Thesis Guidelines for Thesis Professors
First, the Honors College at ETSU thanks you for considering the role of an Honors Thesis Professor.
The ETSU Honors College Programs require students to complete and present an Honors Thesis prior to
their graduation as an Honors College Scholar, a title that appears on both their diploma and transcript.
The experience as an Honors College Thesis Professor will be familiar to you ---
in fact, we consider the Honors Thesis to be a miniature version (one year instead of two)
of a Master's thesis. Many Honors students continue their education in graduate or
professional schools, and the Honors Thesis should help prepare the student for similar work.
Your role concentrates on assisting the student in three major areas---
- aiding the student in selecting, developing and refining a thesis topic;
- teaching of discipline-based research skills; and
- helping the student develop the ability to do independent academic research in your discipline.
Your role also includes helping the student identify two additional faculty to serve as Thesis
Readers and assisting them in arranging an oral presentation of their Honors Thesis (see
As usual in these circumstances, you also are responsible for the academic integrity of the student's work and should help the student to be aware and sensitive to plagiarism and/or misrepresentation of information. It is expected that the Thesis Professor and Thesis Readers will maintain an ethical relationship with the student. As a consequence, you will need to be sensitive to the issue that you are involved in a professional collaboration with the student. When the thesis makes a worthwhile contribution suitable for publication in your discipline, joint student-professor authorship often is appropriate.

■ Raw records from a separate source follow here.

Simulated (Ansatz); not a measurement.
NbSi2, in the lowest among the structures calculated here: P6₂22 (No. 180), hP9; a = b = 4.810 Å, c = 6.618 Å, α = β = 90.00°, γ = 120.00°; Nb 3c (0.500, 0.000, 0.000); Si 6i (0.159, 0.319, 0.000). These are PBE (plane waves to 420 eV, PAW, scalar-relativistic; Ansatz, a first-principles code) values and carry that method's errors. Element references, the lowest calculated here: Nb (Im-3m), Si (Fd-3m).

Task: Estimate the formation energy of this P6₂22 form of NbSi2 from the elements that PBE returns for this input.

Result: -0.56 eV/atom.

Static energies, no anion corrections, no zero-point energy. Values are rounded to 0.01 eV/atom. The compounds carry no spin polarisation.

Junior-level Honors College students are asked to interview a number of faculty in order to select a topic and an expert (you) with which to work. Students have been forewarned that their initial topic usually is too general and that they will need to do some preliminary research, in consultation with their chosen Thesis Professor(s), to refine their thesis question. Junior Honors
College students will bring you a Thesis Proposal Form for your signature; the form must be completed and submitted by the student to the Honors
College office (129 Yoakley Hall) by a date set in April. The form can be submitted earlier, of course!
Note that the form also has a choice of grading options for the first semester of thesis work; it is your prerogative to assign the student either a grade or an Incomplete. The choice of grade assignment is included on the Thesis Proposal Form to insure that this issue is discussed with the student in advance. If you prefer to assign an Incomplete until the student has completed the thesis, please be prompt in submitting a grade change for them in the Spring
as they cannot graduate with an Incomplete in Senior Thesis!
By the beginning of their Senior year, students should have a fairly well defined thesis question, be enrolled with you, and ready to go! You should meet with this student early in the semester to establish a timetable and to select two additional faculty to serve as readers for the thesis. See the section on
Execution (below) for more explanation of Thesis format and for ideas on how to help the student progress.
Typically, Senior Honors College students enroll in two semesters (3 credit hours each; maximum 2 semesters total
= 6) of a course called Senior Honors Thesis; the course number, -4018, applies across campus in all departments and a section number will be assigned under your name.
Your department should activate this course for your student and
provide a permit for the student once the course number has been
Hopefully, this course will be considered as a portion of the required hours for a major/minor in your department. In situations where the thesis project requires more extensive laboratory or creative work, public service, or field experience, it is your prerogative to offer the student Independent Study hours prior to their Senior year. In these instances, the student will need to know how the combination of Independent Study and Senior Thesis hours will impact on their degree requirements.
For additional information, I have included a copy of the Thesis Guidelines provided to the students. In general, Honors
College students have been informed of the following:
- They must utilize primary literature appropriate to their field in their thesis research.
- The Honors Thesis must be academically honest and in full compliance with ethical guidelines appropriate to the field of study.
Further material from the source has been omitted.